No matter the type of internet service you utilize, some form of data communications equipment is required to establish a connection with your ISP. In most cases, this is usually a modem or a network terminal connected to the service provider’s infrastructure via a medium like optical fiber used for sending and receiving packets.
For fixed wired internet, you also need networking hardware, such as an ethernet cable that you can use to connect your devices to a modem or a router. The latter is a piece of equipment responsible for routing traffic between the internet and the devices in your home. At the same time, most routers also allow you to connect wirelessly to the web via local WiFi.
Importantly, your network, a public IP address assigned to your router, and all your devices (private IP addresses for all your internet-connected devices) within are given their own IP addresses via the Internet Protocol. IP addresses are unique numerical identifiers that contain location information and allow devices to communicate with other interconnected devices on the web.
For these reasons, it’s a crucial element that provides the necessary framework for transferring data between different networks and devices connected to the internet.
The Internet Infrastructure and its Resilience
In the previous section, we have explored the various technologies your ISP can utilize to get your home online and how you can access the internet via your devices.
Now the question is: how do internet providers access the web in the first place, and how resilient is their infrastructure?
The Internet Backbone: The Heart of the Web
As discussed earlier, the internet consists of numerous smaller networks linked together as part of one huge infrastructure on our planet (and even in space via satellites).
The core of this infrastructure is the internet backbone that links together the largest and fastest networks providing the most coverage for citizens worldwide. In some way or another, your ISP leverages this backbone to connect your home and several others to the web.
Interestingly, the core providers of the internet backbone are also ISPs. However, unlike those that provide services directly to consumers and smaller organizations, backbone ISPs are on the highest tier (Tier 1) of the web ecosystem.
Tier 1 ISPs operate massive networks that reach numerous countries across the globe. Featuring their own high-speed infrastructure using fiber optic cables – on land and even underwater –, Tier 1 carriers rarely provide services to end-users. Instead, they serve Tier 2 ISPs.
Most importantly, Tier 1 ISPs are so large that they do not have to pay Tier 1 ISPs for routing traffic over their networks. Instead, they sign peering agreements with providers on the same level to interconnect their ecosystems and extend their reach. On the other hand, they charge Tier 2 ISPs for transmitting data via their infrastructure.
Providing services on either a regional or a national level, Tier 2 ISPs are the most common internet service providers that sign settlement-free peering agreements with other Tier 2s and purchase access to Tier 1 networks at the same time.

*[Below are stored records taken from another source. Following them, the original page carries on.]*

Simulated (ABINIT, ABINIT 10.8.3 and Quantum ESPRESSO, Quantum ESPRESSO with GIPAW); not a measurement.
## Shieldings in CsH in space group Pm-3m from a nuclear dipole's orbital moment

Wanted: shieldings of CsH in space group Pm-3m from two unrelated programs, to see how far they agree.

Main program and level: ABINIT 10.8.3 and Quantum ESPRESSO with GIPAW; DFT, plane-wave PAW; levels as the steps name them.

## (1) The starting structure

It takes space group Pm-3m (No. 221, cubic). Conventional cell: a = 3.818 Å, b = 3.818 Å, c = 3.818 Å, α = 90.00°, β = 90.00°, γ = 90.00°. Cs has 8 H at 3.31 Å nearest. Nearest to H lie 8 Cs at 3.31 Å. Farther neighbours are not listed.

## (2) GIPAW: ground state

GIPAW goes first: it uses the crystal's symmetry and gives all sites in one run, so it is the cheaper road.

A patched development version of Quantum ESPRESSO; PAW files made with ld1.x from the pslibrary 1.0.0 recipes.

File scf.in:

Finally, Tier 3 ISPs are the ones that directly connect consumers and some organizations to the web. However, unlike the ones on the higher levels, Tier 3 providers do not have an infrastructure of their own. Instead, they purchase IP transit from Tier 2 services and are responsible for establishing the connection leading to consumers’ homes or businesses premises.
Internet Exchange Points
While the three-tiered model of internet service providers offers web access for most parts of the world, the infrastructure needs additional tweaks to do this efficiently.
For example, despite the high-speed technology utilized by ISPs, data packets from one provider to another in the same city can travel the country or region to be exchanged due to inefficient paths. And this is the exact reason why internet exchange points (IXPs) have been created.
Operated primarily by non-profit organizations, internet exchange points represent physical locations on the edge of different networks that web infrastructure firms (e.g., content delivery networks, ISPs) can leverage to connect with each other.
By connecting directly to IXPs through the Border Gateway Protocol (BGP), entities can establish shorter routes for internet traffic and improve the local web infrastructure by making it more resilient, cost-efficient, and faster.
Potential Vulnerabilities and Caveats
While the internet infrastructure has significantly developed since the early days and the backbone remained relatively resilient, there are still many caveats that could wreak havoc and compromise integrity on the local level.
A part of the internet infrastructure’s vulnerabilities can be exploited (either on purpose or by accident) via human intervention.
For example, in the course of a war, the spread of information over the internet could provide an advantage to one side. As a result, one side may decide to purposely destroy the local infrastructure that effectively limits digital communication between not just the military, but also the citizens.
In the early stages of the Russo-Ukrainian conflict, Russian forces destroyed 3G and 4G towers as they moved into the country, causing disruptions in mobile traffic even for their own forces. At the same time, it’s only due to the huge number of ISPs in Ukraine and the unified efforts of the government and internet companies that prevented serious nationwide outages. Although, citizens in Ukraine could still experience regular connection-related problems or remain without one in areas with intensive conflicts.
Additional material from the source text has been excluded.